100 GBIF datasets, improved

clean

Biodiversity data papers are a special kind of scientific publication. As explained by Chavan and Penev (2011):

A data paper is a journal publication whose primary purpose is to describe data, rather than to report a research investigation. As such, it contains facts about data, not hypotheses and arguments in support of those hypotheses based on data, as found in a conventional research article. Its purposes are threefold: to provide a citable journal publication that brings scholarly credit to data publishers; to describe the data in a structured human-readable form; and to bring the existence of the data to the attention of the scholarly community.

In recent years many publishers of GBIF data have also published data papers describing their GBIF datasets. If the data paper manuscript was submitted to a Pensoft journal, the dataset was carefully audited (Penev et al. 2019). Manuscripts were not passed to reviewers until dataset errors in structure, format or compliance with Darwin Core recommendations were corrected.

As of 2021-07-13, 100 GBIF datasets had passed through the Pensoft audit process and in many cases had been substantially improved. In this blog post I give an overview of the data errors found in the GBIF datasets.

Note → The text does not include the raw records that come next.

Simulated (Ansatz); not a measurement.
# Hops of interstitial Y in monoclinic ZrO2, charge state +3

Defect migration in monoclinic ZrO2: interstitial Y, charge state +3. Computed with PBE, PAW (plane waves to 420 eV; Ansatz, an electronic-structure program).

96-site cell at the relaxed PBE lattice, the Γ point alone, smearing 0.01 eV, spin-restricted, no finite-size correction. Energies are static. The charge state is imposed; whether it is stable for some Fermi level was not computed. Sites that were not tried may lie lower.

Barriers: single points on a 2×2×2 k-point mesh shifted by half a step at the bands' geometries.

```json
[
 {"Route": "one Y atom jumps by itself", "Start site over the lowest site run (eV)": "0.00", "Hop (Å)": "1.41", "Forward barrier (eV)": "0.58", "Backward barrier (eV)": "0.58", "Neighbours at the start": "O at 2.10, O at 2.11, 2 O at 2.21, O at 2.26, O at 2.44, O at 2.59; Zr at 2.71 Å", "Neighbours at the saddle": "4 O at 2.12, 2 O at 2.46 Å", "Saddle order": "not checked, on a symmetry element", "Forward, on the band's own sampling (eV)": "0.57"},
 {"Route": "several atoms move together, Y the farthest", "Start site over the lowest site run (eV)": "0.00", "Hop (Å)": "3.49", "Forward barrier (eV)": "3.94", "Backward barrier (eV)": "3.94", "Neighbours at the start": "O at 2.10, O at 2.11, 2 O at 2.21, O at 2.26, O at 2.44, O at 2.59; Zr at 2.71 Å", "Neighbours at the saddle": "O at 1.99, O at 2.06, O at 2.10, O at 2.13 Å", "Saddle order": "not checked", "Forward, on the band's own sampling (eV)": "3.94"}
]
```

In this overview I’ve used data problem categories that overlap to some extent, and although I avoided double-counting an error, the numbers should not be regarded as exact sample statistics. The numbers are also minima, as I haven’t counted very minor errors that occurred only once or twice in a dataset.

Please also note that the 100 datasets audited were original datasets, not the datasets after processing by GBIF. These original datasets were downloaded as Darwin Core “source archives” from IPTs or from the GBIF website. There is, of course, some overlap between the data quality checks carried out independently by Pensoft and by GBIF. From the data publisher’s point of view, an important difference is that GBIF does not require publishers to fix the problems it identifies.

The cost of the data auditing service provided by Pensoft is included in the article processing charges for the data paper. Pensoft also offers data auditing and cleaning as a stand-alone service (Mesibov 2020).

Structural problems

Three datasets contained records with field shifts, where blocks of data items were shifted “right” or “left” into fields in which they did not belong.

Four datasets had incompletely joined “event.txt” and “occurrence.txt” files. In other words, there were eventID entries in “occurrence.txt” that were not found in “event.txt”. In a database, this would be called a referential integrity failure. Another dataset contained an “extendedmeasurementorfact.txt” table with no joining field (foreign key) at all.

File content problems

Five occurrence-record datasets contained records that were exact duplicates apart from the unique code in occurrenceID. Some partial-duplicate records were also queried during audits and removed by authors after inspection.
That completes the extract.